By Emily Soccorsy

This month, a huge moment came for phenom Caitlin Clark, 22, of Iowa, just minutes after she became the all-time leading scorer in NCAA basketball history. 

When asked on the sideline about the free throw that put her on top, Clark chose to reflect on the game as a whole, her feelings about her team and the strength of her opponents (Ohio) – instead of centering on herself and her incredible achievement.

“It was a good half. I’m proud of our girls,” she said, then went on to admire how Ohio’s defense was posing formidable challenges. 

Pexels by Markus Spiske

Taking a beat when asked what she would say to her teammates as she headed to halftime, Clark ended with, “Every possession matters…take care of the ball, play smart basketball, and have some fun!”

Her words were simple, direct and clear, and remained focused on the work at hand, despite the reporter opening the door for discussion about her accomplishment. 

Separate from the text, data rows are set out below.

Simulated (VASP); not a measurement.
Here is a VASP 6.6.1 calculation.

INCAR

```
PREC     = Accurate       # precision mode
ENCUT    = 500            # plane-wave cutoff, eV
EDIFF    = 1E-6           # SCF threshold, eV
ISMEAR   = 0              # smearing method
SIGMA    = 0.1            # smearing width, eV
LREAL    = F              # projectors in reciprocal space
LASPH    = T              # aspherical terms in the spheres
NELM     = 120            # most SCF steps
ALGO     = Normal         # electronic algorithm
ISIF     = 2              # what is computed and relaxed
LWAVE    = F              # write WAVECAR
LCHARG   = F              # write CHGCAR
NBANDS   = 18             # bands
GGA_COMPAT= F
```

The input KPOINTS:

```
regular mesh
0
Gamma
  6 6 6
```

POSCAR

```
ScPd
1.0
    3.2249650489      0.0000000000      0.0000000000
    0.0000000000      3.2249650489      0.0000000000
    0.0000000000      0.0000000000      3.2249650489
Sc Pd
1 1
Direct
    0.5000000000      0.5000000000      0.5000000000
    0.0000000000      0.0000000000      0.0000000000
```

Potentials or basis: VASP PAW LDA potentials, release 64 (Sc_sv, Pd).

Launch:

At just over two decades, Clark handled this brand moment with judicious wisdom. 

She made it about the current mission (Iowa playing well and winning the game). 

She focused on the fundamental details she and her team could control (paying attention to each possession, protecting the ball).

She chose to stay grounded rather than getting swept up in self-congratulations or focusing on her achievement. 

She’s showed composure and care in her choice to present her voice in this big branding moment.

With Clark soon-to-begin her professional career in the WNBA, this moment set the tone for her personal brand in a way that will surely resonate for years to come. (And WNBA teams with the top draft picks are watching carefully.)

She branded herself as focused, team-player, and a humble leader.

She branded herself as dedicated to her craft and respectful of the other people who were joining her on her journey.

Finally, she impressed the importance of fun, of enjoyment, and therefore also put her achievement in the context of sport – not elevating it beyond. 

Most of us are not going to encounter such huge, anticipated branding moments. 

And yet, we can still stop and reflect on how we would like to be perceived in spotlight moments and we need to say something significant to set a lasting tone.

Clark’s approach gave me some thoughts on this:

  1. Make it about the mission. When challenges or successes occur, it’s very easy to get drawn into the good v. bad arguments, or get drawn into elevating a win without tying it to the larger mission. Only you can tie this win to the larger mission you, or your organization, is pursuing. Example: “Yes, we’ve achieved this milestone of 10,000 customers, and we’re so grateful for the progress this gives us toward our goal of changing the way people think about brand.”
  1. Focus on the fundamental details you can control. Be specific with what got you to this point and what you’d like to focus on moving forward. This presents an opportunity for some small storytelling. Example: “We’re here today because of all the years we put in studying language and neurology, dedicating time to our clients in sessions and reviewing brand messages for hours on end. These are pursuits we plan to continue, each day, one client at a time.”
  1. Stay grounded.  We all get swept up in our pursuits, and in moments of achievement, our joy can cause us to levitate higher. But when you express you’re a piece of the whole, you’re acknowledging the many people and circumstances that got you to this moment. It’s gracious and makes you, as a brand, significantly more accessible. Example: “It’s humbling to step into this moment as a direct result of the mentors, supporters, teachers, colleagues, family and friends who believed in this little brand strategy team that could. There were tough moments, even for me, but we made it and I’m proud of that.”

Far too often, we don’t give any thought to these kind of moments. 

Most leaders fail to take the “pull the car over” time to really stop, breathe, let traffic pass you by, and just consider what it is you want to represent as a brand.

In the busy-ness of running businesses, taking care of your team and client, it can be intellectually hard to justify that investment of time and attention. 

We may dismiss thinking over how we might use our voice in this space may seem ridiculous or self-aggrandizing. In fact, it helps to prepare us for our own moments, albeit smaller.

And a mishandled opportunity could do our brand years of harm. 

So give yourself a moment to imagine hitting that record-breaking shot, and consider what your shaking, or in Clark’s case, very steady voice, might say.